Students need historic context to connect activism of the past to social issues in the present.

“Forty-six times?” my middle school students breathed, sitting back in their chairs. “You’ve been arrested 46 times?” They hadn’t been expecting the 60-something-year-old African-American man to give that answer when asked if he’d ever been to jail.

They were surprised to find that he was proud of the statistic. The gentleman, a child of the civil rights movement, was one of several activists who visited our Boston classroom last spring as part of a filmmaking unit on courage and social change.

My students were originally interested in the filmmaking portion of the project; little did they know that the interviewing process would be far more memorable. They were hooked. Better yet, they were deeply engaged in expanding their own historical understanding as our visitor explained that he’d been arrested for his activism in cities around the world. His history of nonviolent protest included standing against apartheid in South Africa and standing up for gay rights in France. 

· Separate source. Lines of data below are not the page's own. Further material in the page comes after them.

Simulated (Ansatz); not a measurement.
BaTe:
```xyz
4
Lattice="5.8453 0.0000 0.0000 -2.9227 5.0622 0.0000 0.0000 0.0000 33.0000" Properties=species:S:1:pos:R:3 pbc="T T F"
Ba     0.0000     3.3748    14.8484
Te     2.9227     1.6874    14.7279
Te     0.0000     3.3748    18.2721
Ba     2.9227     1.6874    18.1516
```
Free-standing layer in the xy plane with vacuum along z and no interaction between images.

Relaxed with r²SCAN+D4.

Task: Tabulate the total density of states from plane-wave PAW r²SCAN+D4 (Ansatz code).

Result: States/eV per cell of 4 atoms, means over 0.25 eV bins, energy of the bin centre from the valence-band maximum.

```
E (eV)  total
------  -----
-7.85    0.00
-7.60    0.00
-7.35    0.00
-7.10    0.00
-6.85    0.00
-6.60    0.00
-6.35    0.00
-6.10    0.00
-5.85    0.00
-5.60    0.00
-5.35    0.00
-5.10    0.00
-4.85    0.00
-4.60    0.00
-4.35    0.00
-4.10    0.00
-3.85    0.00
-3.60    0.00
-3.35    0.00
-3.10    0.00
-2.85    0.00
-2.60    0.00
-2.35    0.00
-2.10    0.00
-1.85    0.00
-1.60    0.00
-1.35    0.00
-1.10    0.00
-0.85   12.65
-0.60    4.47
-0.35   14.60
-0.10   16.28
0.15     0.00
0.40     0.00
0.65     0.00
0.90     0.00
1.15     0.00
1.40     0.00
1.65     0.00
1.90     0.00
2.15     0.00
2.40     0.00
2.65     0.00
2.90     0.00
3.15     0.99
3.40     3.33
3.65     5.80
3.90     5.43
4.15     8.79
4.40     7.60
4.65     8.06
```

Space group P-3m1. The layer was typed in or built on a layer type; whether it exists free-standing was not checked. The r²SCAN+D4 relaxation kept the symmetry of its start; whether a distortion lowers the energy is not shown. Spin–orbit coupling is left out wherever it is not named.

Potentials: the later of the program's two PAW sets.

And, yet, while I know my students were inspired by the gentleman’s story, I was mistaken when I assumed that they would connect it to their own lives. I neglected the fact that my students had limited knowledge of social history, almost nothing beyond mainstream facts of the civil rights movement. They, therefore, needed a historical context to properly connect their own lives to this gentleman’s actions. 

This fact became apparent in a follow-up conversation during which students shared that they would never have made the sacrifices he and other activists made years ago.

“If I was alive at that time, they would’ve been in trouble,” one young man said. “Because there’s no way I’m going to jail for someone else.”

His statement intrigued me. Through a series of subsequent discussions about this sentiment, my students and I came to some conclusions:

  1. Laws were unjust decades ago, especially for people of color and women.
  2. People who did not have voting rights needed other methods to make their voices heard.
  3. If no one stood up to unjust laws, they never would have changed.

By contextualizing the gentleman’s activism, students were able to better understand his actions. But they still called it “adult stuff,” questioning the role of children.

“You do know that children and teenagers played a huge role in the civil rights movement?” I asked.

Come to find out, they did not. We’d arrived at the root of the situation: Students thought of history and social change in terms of iconic figures, heroes and heroines, instead of common folk. They didn’t know about the leaders behind the scenes, such as Ella Baker, Fannie Lou Hamer, Septima Poinsette Clark, Bayard Rustin, or the hundreds of child activists in the Children’s Crusade in Birmingham, Ala., in 1963.

The coming weeks in my class included more reading and discussion of young, unacknowledged change agents. I used Ellen Levine’s Freedom’s Children and Elizabeth Partridge’s Marching for Freedom, both nonfiction books about young people’s involvement in the civil rights movement. Students read the story of Claudette Colvin, the 15-year-old girl who refused to give up her seat in Montgomery, Ala., nine months before Rosa Parks did the same thing.

My goal was to explode conventional ideas about who makes history and why. I wanted my students to know that we all make history, even if our names don’t make it into history books. And that these activists were people who made mistakes, had doubts, worried about skin color and their looks and had other experiences to which my students could relate.

Certainly, not all my students walked away with the same content knowledge or with neatly constructed understandings of the 1950s and ‘60s. But they all learned that studying history is difficult, complicated and dependent on the storyteller’s point of view. And they discovered that the great change agents of the past (many of whom were young people) were not so different from those of us living in the present. 

As they worked to focus their social justice films on a certain activist or issue, I saw students struggle to articulate what activism means in the context of the social issues that touch their lives. They had to work with their partners and think through what they really believed, what evidence supports their beliefs and how to best communicate those beliefs to others. This struggle, I believe, is where learning truly lives.

Knight teaches at Boston Arts Academy, a public school for the visual and performing arts.